Musk announced the deal on X over the weekend, framing it as the floor, not the ceiling. “The $16.5B number is just the bare number,” he wrote, adding that actual output “is likely to be several times higher.” He also said he “will walk the line personally to accelerate the pace of progress,” half-jokingly talking about the fab’s proximity to his Austin home. That kind of visibility — both literal and strategic — could give Tesla leverage it didn’t have with overseas chip fabs.
“The strategic importance of this is hard to overstate,” Musk wrote. And as his company continues to struggle, he needs that to be the case.
The relationship between these two companies isn’t new. Tesla already uses Samsung’s silicon in its current-generation Hardware 4 systems, which power the current version of the EV-maker’s Full Self-Driving (FSD) capabilities. But Tesla shifted production of the AI5 to TSMC (to be produced first in Taiwan but soon in Arizona). This new deal pulls Samsung back into the center of Tesla’s AI roadmap, giving it the nod for AI6 — a chip expected to roll out around 2027 or 2028.

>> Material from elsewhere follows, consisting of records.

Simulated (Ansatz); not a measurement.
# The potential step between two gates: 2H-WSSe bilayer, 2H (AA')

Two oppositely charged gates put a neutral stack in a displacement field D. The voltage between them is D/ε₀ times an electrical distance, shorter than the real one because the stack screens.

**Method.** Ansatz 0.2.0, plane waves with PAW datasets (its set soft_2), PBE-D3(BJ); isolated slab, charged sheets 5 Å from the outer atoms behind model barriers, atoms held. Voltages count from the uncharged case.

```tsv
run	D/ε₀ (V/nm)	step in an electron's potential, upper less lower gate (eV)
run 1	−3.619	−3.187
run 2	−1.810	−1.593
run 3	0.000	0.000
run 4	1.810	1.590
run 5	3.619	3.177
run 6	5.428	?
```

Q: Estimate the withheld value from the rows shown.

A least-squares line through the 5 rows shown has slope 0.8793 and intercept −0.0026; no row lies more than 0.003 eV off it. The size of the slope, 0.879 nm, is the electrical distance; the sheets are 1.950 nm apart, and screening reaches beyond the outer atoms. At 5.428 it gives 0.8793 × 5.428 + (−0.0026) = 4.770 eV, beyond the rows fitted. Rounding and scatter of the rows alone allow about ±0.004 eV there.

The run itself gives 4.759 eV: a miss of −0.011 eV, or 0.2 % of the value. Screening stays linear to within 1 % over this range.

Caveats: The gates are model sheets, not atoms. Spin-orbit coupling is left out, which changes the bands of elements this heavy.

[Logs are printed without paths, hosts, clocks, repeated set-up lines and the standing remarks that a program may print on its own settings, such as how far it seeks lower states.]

What’s powering Tesla’s demand isn’t just vehicles. The company’s chips run across a growing stack of products: FSD systems, the coming (but delayed) Optimus humanoid robot, and the company’s AI training clusters. The move also positions the company to reduce its reliance on third-party hardware from Nvidia and AMD as Tesla continues to build a vertically integrated AI stack. That means more custom chips, more foundry space, and more supplier leverage. Samsung is now a direct beneficiary.
Tesla’s broader context sharpens the stakes. The company is fresh off its Q2 earnings, in which Musk warned of choppy quarters ahead, but investors are laser-focused on the company’s AI-led ambitions — robotaxis, robots, and Dojo-powered training centers all point toward a bigger AI stack that runs on custom chips.
The move also fits Musk’s — and President Donald Trump’s — broader “onshoring” streak. Musk, from Gigafactories to supercomputers, has increasingly shifted production onto U.S. soil. With Samsung’s fab just a short drive from Tesla’s Gigafactory Texas, the logistics — and the optics — work in his favor.
For Samsung, the agreement is both a breakthrough and a test. Its U.S. foundry business has struggled to attract major customers despite massive capital outlays and a flood of incentives from the Biden administration’s CHIPS Act. Delays, yield issues, and fierce competition from TSMC have limited Samsung’s market share to just 8% of global foundry revenue. Tesla, meanwhile, is exactly the kind of customer Samsung needed: deep pockets, long timelines, and an appetite for bleeding-edge AI chips.
Still, the deal could squeeze Samsung’s margins, especially if Tesla demanded (as some analysts seem to think) favorable pricing to offset the foundry’s relative inexperience. And while A16 production is expected to soon ramp up, Samsung’s ability to hit the timeline and deliver chips at Tesla’s scale could still be a challenge. But if Samsung can deliver, the company could draw more high-end clients to its U.S. operations. And if Tesla’s AI6 rollout goes according to plan, the deal could mark a turning point in how the automaker controls its AI future — from chip to bot to car.